Debugging macros can take a lot of time. We are much better off avoiding them except in the very rare cases when neither constants, functions nor templates can do what we want.

What are the rare cases?

If you want actual textual replacement, that's where you use macros. Take a look at Boost.Preprocessor, it's a great way to simulate variadic templates in C++03 without repeating yourself too much.

In other words, if you want to manipulate the program code itself, use macros.

Another useful application is assert, which is defined to be a no-op when NDEBUG is not defined (usually release mode compilation).

That brings us to the next point, which is a specialization of the first one: Different code with different compilation modes, or between different compilers. If you want cross-compiler support, you can't get away without macros. Take a look at Boost in general, it needs macros all the time because of various deficiencies in various compilers it has to support.

Another important point is when you need call-site information without wanting to bug the user of your code. You have no way to automatically get that with just a function.

#define NEEDS_INFO() \
  has_info(__FILE__, __LINE__, __func__)

With a suitable declaration of has_info (and C++11/C99 __func__ or similar).

This question doesn't appear to have a definite, closed-form answer, so I'll just give a couple of examples.

Suppose you want to print information about a given type. Type names don't exist in the compiled code, so they cannot possibly be expressed by the language itself (except for C++ extensions). Here the preprocessor must step in:

#define PRINT_TYPE_INFO(type) do { printf("sizeof(" #type ") = %zu\n", sizeof(type)); } while (false)

PRINT_TYPE_INFO(int);
PRINT_TYPE_INFO(double);

Similarly, function names are not themselves variable, so if you need to generate lots of similar names, the preprocessor helps:

#define DECLARE_SYM(name) fhandle libfoo_##name = dlsym("foo_" #name, lib);

DECLARE_SYM(init);   // looks up "foo_init()", declares "libfoo_init" pointer
DECLARE_SYM(free);
DECLARE_SYM(get);
DECLARE_SYM(set);

My favourite use is for dispatching CUDA function calls and checking their return value:

#define CUDACALL(F, ARGS...) do { e = F(ARGS); if (e != cudaSuccess) throw cudaException(#F, e); } while (false)

CUDACALL(cudaMemcpy, data, dp, s, cudaMemcpyDeviceToHost);
CUDACALL(cudaFree, dp);

Since this an Open ended Question an trick which I often use and find convenient.

If you want to write an wrapper function over an free function like say malloc, without modifying each and every instance in your code where the function is called then a simple macro shall suffice:

#define malloc(X) my_malloc( X, __FILE__, __LINE__, __FUNCTION__)
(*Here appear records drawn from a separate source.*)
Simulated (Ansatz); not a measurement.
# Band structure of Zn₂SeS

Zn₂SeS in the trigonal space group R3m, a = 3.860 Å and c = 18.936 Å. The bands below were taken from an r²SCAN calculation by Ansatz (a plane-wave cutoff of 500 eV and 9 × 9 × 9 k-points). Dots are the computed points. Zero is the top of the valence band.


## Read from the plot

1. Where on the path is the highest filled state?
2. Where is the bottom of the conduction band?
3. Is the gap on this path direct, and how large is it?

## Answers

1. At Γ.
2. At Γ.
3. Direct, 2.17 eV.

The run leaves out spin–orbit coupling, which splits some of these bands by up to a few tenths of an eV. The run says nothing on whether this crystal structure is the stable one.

void* my_malloc(size_t size, const char *file, int line, const char *func)
{

    void *p = malloc(size);
    printf ("Allocated = %s, %i, %s, %p[%li]\n", file, line, func, p, size);

    /*Link List functionality goes in here*/

    return p;
}

You can often use this trick to write your own memory leak detector etc, for debugging purposes.

Though the example is for malloc it can be re-used for any free standing function really.

One example is token pasting if you want to use a value as both an identifier and a value. From the msdn link:

#define paster( n ) printf_s( "token" #n " = %d", token##n )
int token9 = 9;

paster( 9 ); // => printf_s( "token9 = %d", token9 );

There are also cases in the c++ faq where though there may be alternatives the macro solution is the best way to do things. One example is pointers to member functions where the right macro

 #define CALL_MEMBER_FN(object,ptrToMember)  ((object).*(ptrToMember)) 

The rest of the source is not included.